Water oxidation takes place at the anode, whereby O2 is generated by harvesting energy from light waves. These light waves supply energy to the electrons present in the anode material and enable these electrons to travel via the external circuit to reach the cathode material. Here, the cathode material and the received electrons lead to the formation of H2.

So far, finding photoelectrochemical systems that efficiently perform this process has been very difficult due to many reasons. TiO2 is a popular and extensively used photoanode material. But this material can only absorb high-energy light—that is, energy from light in the ultraviolet region.

Since it is more desirable to manipulate the energy from longer-wavelength light, TiO2 can be combined with noble metals such as silver or gold, to make it sensitive to visible light. But this approach would prove very costly in terms of commercial applications.

To resolve this challenge, a team of researchers from Tokyo Tech developed the world’s first visible-light photoanode made of cobalt-doped TiO2. Cobalt is an earth-abundant material.

The researchers’ study was published in the ACS Applied Materials & Interfaces journal. The study describes the process of photoanode fabrication, which is unexpectedly simple. In this process, thin TiO2 films are produced onto a substrate using a typical procedure, and cobalt is subsequently introduced by submerging the films into a solution containing aqueous cobalt nitrate.

This study demonstrates that a visible light-driven photoelectrochemical cell for water oxidation can be constructed through the use of earth-abundant metals without the need for complicated preparation procedures.

Kazuhiko Maeda, Study Lead and Professor, Department of Chemistry, Tokyo Institute of Technology

Using numerous types of scanning electron microscopy and spectrometry analyses, the scientists discovered the particular structure and composition of the cobalt-altered surface of the TiO2 photoanode to find out how cobalt enables the TiO2 material to absorb visible light to move electrons and promote the oxidation of water.
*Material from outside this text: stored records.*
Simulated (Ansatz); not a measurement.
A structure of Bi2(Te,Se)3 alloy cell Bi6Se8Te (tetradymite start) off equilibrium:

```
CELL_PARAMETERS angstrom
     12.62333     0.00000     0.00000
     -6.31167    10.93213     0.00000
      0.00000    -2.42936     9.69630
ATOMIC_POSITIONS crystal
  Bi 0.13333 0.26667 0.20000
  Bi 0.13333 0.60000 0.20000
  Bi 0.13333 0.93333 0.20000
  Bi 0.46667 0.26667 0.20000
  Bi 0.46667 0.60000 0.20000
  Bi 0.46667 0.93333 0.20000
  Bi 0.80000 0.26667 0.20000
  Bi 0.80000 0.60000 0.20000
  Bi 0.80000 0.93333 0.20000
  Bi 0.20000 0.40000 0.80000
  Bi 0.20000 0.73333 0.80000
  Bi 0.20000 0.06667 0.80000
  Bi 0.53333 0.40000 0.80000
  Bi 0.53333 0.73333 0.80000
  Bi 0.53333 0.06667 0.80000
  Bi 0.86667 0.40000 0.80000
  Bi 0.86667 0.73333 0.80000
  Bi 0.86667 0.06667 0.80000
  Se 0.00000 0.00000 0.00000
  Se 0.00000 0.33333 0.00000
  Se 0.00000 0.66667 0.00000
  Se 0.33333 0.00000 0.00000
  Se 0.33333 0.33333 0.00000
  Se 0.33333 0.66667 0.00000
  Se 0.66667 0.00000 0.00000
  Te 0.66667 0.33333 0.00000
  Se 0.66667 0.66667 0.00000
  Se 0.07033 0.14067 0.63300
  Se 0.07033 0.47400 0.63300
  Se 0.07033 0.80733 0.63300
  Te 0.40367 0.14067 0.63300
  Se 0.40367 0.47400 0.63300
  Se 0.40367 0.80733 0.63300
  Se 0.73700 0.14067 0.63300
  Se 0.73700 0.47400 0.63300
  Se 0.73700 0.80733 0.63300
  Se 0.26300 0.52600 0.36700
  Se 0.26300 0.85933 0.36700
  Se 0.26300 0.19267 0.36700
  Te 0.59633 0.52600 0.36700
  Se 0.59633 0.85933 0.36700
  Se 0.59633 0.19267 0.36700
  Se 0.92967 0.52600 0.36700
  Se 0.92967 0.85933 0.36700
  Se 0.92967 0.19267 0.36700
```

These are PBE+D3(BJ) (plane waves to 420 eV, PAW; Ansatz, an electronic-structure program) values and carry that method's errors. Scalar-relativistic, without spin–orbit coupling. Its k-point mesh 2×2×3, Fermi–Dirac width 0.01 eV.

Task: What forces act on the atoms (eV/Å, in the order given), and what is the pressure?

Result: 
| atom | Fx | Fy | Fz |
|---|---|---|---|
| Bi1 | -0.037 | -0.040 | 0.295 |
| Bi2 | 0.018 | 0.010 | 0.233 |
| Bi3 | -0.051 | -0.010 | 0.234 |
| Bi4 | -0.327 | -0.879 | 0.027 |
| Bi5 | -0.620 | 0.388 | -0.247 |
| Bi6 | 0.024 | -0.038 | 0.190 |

It was found that in addition to capturing visible light and transferring charges (electrons) at the TiO2 interface, cobalt domains also act as catalytic sites that cause the oxidation of water. The scientists also discovered that the performance of the final modified photoanode is affected by the structure of the base TiO2 thin film, apparently by enabling a better or worse accommodation of the atoms of cobalt.

The fabrication parameters can be modified to easily alter the TiO2 film structure. This technique enabled the researchers to perform various tests to get a better understanding of this phenomenon.

Despite this, more studies still need to be carried out because the design of the photoanode will have to be further improved to enhance the charge transfer process, which takes place between the TiO2 substrate and the cobalt atoms, to obtain higher water oxidation rates.

Nonetheless, the recommended water oxidation system is non-sacrificial, which provides a major benefit. To put this in simpler terms, the materials used do not depend on energy-rich oxidants, reductants, or both (that is, sacrificial reagents).

So far, cobalt-sensitized water photooxidation systems had been comprised of powder-based photocatalysis, which work only in the presence of a sacrificial electron acceptor. Therefore, the present study also demonstrates sacrificial reagent-free visible-light water splitting using a cobalt-sensitized semiconductor material (TiO2).

Kazuhiko Maeda, Study Lead and Professor, Department of Chemistry, Tokyo Institute of Technology

It is hoped that the study will act as a step forward to all those researchers who are struggling to realize low-cost water splitting to guarantee a greener future.